Drug Court Graduates Celebrate Year of Sobriety
Many Thank the Nonjudgmental Approach of Project Recovery Program
This Monday, 27 recovering drug addicts and alcoholics celebrated 12 months of court-supervised sobriety with hearty handshakes from judges Thomas Adams and Jean Dandona, who presided over their graduation from one of eight “drug court” diversion programs. Many of the graduates — who entered their respective programs rather than face criminal prosecution — sang the praises of Marcel Meier, manager for Project Recovery.

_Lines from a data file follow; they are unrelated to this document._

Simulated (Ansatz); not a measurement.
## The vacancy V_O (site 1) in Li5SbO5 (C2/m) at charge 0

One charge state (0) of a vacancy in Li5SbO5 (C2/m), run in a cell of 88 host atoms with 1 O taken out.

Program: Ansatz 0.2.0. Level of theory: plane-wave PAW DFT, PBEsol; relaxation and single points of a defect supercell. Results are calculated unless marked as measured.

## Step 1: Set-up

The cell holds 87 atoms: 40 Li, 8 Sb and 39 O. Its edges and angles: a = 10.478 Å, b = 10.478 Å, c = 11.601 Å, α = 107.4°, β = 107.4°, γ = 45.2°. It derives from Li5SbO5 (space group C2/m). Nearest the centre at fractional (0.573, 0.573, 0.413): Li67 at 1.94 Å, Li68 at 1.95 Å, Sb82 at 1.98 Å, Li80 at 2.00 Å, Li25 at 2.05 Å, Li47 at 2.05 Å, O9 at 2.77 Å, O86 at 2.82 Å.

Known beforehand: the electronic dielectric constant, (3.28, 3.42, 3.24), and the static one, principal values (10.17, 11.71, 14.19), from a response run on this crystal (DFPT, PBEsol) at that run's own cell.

One graduate — a self-described “46-year-old Montecito Mommy” — said she achieved a year’s worth of sobriety thanks to Project Recovery’s nonjudgmental and accepting approach. She’d tried Betty Ford for 28 days back in 2006 after a wine-fueled car crash, but to no avail. A taste for Vicodin led to addiction, and two years ago she was back in court on felony charges for failing to return a rental car. Last year, she was charged with felony embezzlement after talking a couple into writing her checks for $5,300 as a deposit on an apartment she did not own. When prosecuting attorney Brian Cota allowed her to sign up for a diversion program, the Substance Abuse Treatment Court, she jumped at the chance. If she could complete 12 months of the program without a hitch, her criminal charges would be expunged. “No conviction,” she exclaimed.
Program leader Meier said about 120 people graduate from the eight programs a year and about 30 drop out or are kicked out. “We give them a lot of chances,” he said. North County addicts favor methamphetamines while their South County counterparts — who tend to be older and whiter, start drug abuse sooner, and are arrested later on — favor opiates such as heroin and Vicodin. Seventy-five percent of drug-court enrollees on the South Coast graduate while only 33 percent of their North County peers do. A follow-up study on the efficacy of drug courts concluded that those who graduated from them tended to have lower re-offense rates.